Keep in Contact the Way You Want, for What you Want
Shelly Aina, IT Manager for the Office of the Vice Provost for Educational Equity, has a passion for the environment and sustainability. Though new to Social Networking, Shelly readily used Yammer’s Groups to tailor her conversations for what mattered to her.
“I suggest that if people use Facebook, they can easily use Yammer.
“I was a bit overwhelmed when I first started to Yammer. I was new at social networking, started “following” everyone I knew, but “My Feed” turned into something that was just about impossible to sift through.”
“I stopped following most individuals, in favor of joining only groups. My Feed is now more manageable. If/when I want to see what more people are talking about, I click “All Company. Now that I’m more comfortable with managing Yammer traffic. I created a few groups, both public and private, to facilitate collaboration and to pool information.”
“For example, I created the Campus Sustainability Office group, added their staff, then made them all administrators. I also created a couple other “sustainability” groups: Ed. Equity – Green Team, Green IT, TerraCyclers, and ITSustains: Social Responsibility.”

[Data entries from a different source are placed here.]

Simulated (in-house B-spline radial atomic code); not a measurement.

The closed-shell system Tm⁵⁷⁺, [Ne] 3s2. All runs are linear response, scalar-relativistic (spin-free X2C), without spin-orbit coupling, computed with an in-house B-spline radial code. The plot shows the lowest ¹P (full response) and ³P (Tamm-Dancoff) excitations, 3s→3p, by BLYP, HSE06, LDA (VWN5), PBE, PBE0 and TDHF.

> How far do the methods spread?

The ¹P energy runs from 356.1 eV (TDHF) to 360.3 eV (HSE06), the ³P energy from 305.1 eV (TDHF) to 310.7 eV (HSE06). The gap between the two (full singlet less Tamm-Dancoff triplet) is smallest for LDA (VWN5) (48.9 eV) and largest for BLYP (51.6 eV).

“Collaborating in Yammer makes it easy for persons at different locations to share information and express ideas in real time. Every so often, I search all the groups to see if something new has been created. I love this tool!”
Bring People Closer
As an Instructional Designer Bryan Ollendyke needs to keep in touch with people across his campus and across the university. Yammer brings teams together whether they are located a in the same building or on a different campus.
“Yammer’s opened up lines of communication otherwise impossible to have happen at a university of our scale. I don’t know what someone down the hall is doing let alone 2 or 3 miles away across campus. Yammer has enabled me to not only let others know what I’m working on but brought my colleagues closer together to make sure we aren’t reinventing the wheel when it comes to tackling IT problems.”
“It’s also been a great way of quickly seeing what others are working on or professional development links that were useful to others. It’s also been critical in assembling the drupal.psu.edu community and we do most of our collaboration via yammer since so many people are on there.”
View Your Conversations; Discover Ideas
As the Team Lead in AIS Web & Communication Services, Diane Weller needs to have her online conversations organized and easily accessible. Rather than referencing numerous email lists, Yammer keeps her conversations with colleagues easily accesible.
“Yammer is a wonderful tool to expand individual and institutional knowledge more efficiently than watching myriad disparate listservs. The ability to see in a single display all of my Yammer posts is helpful to the strategy, organization and cohesiveness of my conversations.”
Yammer also lets Diane see the recent conversations happening in her field, letting her find opportunities without having to subscribe to any particular mailing list.
“It has become useful for me for the discovery of people, ideas, work being done and opportunities at Penn State. ”
“Yammer is currently my choice for one-stop shopping.”
Expand Your Network
Making and Maintaining connections is crucial in any line of work. David Passmore is Professor of Education in the Workforce Education and Development academic program at Penn State who uses Yammer extensively to grow his networks.
“Yammer is my path. I use Yammer to crowdsource questions I need to have answered quickly in my work.”
Since I joined the psu.edu Yammer network, I have made almost 500 postings, and I have received approximately 175 replies that have helped me in my work. I also use Yammer for project management through 20 private Yammer groups, each of which focuses on specific projects with unique sets of team members.
In addition, I use Yammer groups for cooperation and collaboration among participants in all of the courses I teach. I even have an external Yammer group to help induct newly-admitted doctoral students, many of whom are international students, before they arrive on campus.”